Muslims in the United States are standing up and fighting against discrimination, writes Negar Azimi

Four American Muslim groups have filed a lawsuit against United States Attorney General John Ashcroft and federal immigration officials at the Immigration and Naturalisation Service (INS) over the detention of hundreds of Muslim men in California last month.

The coalition, composed of the Arab-American Anti- Discrimination Committee, the Alliance of Iranian Americans, the Council on American-Muslim Relations and the National Council of Pakistani Americans, filed a lawsuit in Los Angeles Federal Court on 24 December, alleging that immigration officials unlawfully arrested and detained men between 16 and 18 December in the state of California. Immigration lawyers say that between 500 and 1,000 men who had voluntarily come to register themselves under new security legislation were detained and, according to some accounts, strip- searched and interrogated amidst inhumane conditions.

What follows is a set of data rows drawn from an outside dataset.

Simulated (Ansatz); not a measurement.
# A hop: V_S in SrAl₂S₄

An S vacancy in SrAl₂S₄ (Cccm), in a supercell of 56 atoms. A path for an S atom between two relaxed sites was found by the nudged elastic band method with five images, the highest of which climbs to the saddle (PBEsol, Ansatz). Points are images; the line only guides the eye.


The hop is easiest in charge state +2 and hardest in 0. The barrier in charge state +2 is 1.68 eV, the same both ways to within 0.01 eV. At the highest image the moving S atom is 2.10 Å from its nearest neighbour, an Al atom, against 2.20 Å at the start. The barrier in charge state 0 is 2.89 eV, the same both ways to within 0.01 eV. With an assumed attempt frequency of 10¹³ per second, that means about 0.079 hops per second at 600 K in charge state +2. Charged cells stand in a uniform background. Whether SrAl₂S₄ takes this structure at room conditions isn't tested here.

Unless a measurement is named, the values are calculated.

Federal officials tell a different version. Official estimates placed the number of arrests at 227 -- all registered for overstaying visas, though some INS accounts have recently shifted the estimate to over 400. INS spokesman Francisco Arcaute has refuted allegations surrounding the inhumane nature of the detentions: "We understand there has been a bit of crowding, but my understanding is that we are meeting basic needs."

Meanwhile, immigration lawyers have said that many of the detained were in the midst of the arduous process of obtaining green cards or simply in limbo with minor visa complications.

Since last month, Muslim men have lined up en masse at immigration offices to be registered. The new measures are part of a large- scale security crackdown in the aftermath of 11 September, targeting men from more than 20 Arab and Muslim nations who lack permanent resident status in the US.

On the first anniversary of the September attacks, the US government launched the National Security Entry Exit Registration System (NSEERS), initially targeting males over the age of 16 from Iran, Iraq, Libya, Syria and Sudan -- requiring them to be interviewed, photographed and fingerprinted by federal authorities. Persons in question must also submit information surrounding their job, visa and student status in routine fashion.

An additional 13 countries were added to the list in October. California is among the first states where non-resident men have been forced to register, while other states have been given later dates.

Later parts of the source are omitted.